Overall, though, experts expect gold prices to largely grow over the long haul. So having a longer-term outlook when investing in the precious metal is key these days.
"It's important not to be surprised by sharp corrections within a broader bull trend," says Hiren Chandaria, managing director at Monetary Metals. "In the near term, downside risk remains if rates stay elevated and liquidity tightens. However, over the longer term, I remain constructive. Gold has the potential to move toward $7,200, though not necessarily within 2026."
Thanks to interest from central banks, there's also likely a "floor" on how low prices can go — even this year, Elliott says.

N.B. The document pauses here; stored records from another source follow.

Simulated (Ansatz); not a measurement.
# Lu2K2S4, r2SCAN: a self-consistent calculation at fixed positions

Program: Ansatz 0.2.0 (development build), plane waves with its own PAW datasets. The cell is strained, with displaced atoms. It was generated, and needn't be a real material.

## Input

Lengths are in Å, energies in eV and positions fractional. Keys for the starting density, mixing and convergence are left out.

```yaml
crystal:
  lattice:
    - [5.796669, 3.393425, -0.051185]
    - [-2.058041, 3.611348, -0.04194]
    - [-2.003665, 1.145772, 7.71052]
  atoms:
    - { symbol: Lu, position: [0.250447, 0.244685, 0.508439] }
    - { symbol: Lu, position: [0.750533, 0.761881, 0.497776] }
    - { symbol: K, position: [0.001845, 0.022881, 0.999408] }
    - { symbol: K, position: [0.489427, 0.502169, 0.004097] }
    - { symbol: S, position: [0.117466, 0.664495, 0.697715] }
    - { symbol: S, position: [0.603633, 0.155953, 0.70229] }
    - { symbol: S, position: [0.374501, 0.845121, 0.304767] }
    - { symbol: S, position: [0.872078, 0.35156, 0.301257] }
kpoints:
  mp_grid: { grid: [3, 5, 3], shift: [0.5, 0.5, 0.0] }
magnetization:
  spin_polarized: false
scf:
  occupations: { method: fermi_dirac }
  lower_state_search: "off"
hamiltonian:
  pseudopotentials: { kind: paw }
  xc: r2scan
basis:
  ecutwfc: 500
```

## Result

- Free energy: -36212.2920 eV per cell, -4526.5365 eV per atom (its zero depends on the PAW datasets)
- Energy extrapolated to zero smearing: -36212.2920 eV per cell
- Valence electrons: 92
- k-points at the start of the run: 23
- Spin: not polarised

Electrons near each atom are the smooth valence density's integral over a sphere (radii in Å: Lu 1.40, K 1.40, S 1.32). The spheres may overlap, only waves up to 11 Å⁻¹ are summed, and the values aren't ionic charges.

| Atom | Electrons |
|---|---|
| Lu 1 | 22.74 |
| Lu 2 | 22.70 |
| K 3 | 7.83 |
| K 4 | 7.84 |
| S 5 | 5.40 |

"Eastern nations are stockpiling precious metals strategically, and they are willing to pay a premium for it," he says.
Watch for falling prices — and act accordingly
Volatility isn't ideal in the investing world, but experts say that, given gold's likely upward trajectory in the long term, the expected volatility can provide much-needed opportunities to expand your holdings this year.
"The key is to distinguish between short-term corrections and long-term trajectory, and in that context, any corrections from here should be seen as opportunities to accumulate," Chandaria says. "Rather than investing a lump sum, I would strongly recommend a buy-on-dips approach. For someone not yet invested, it makes sense to start with about 30% of their intended allocation at current prices, and then add incrementally during periods of weakness."
The bottom line
If you are buying gold, be sure to shop around and compare your options. In addition to buying physical gold, there are options like gold ETFs, gold stocks, gold IRAs, and more, and each has its own unique risks and rewards you'll want to consider. Talk to an investing professional if you need help making the right move for your portfolio and goals.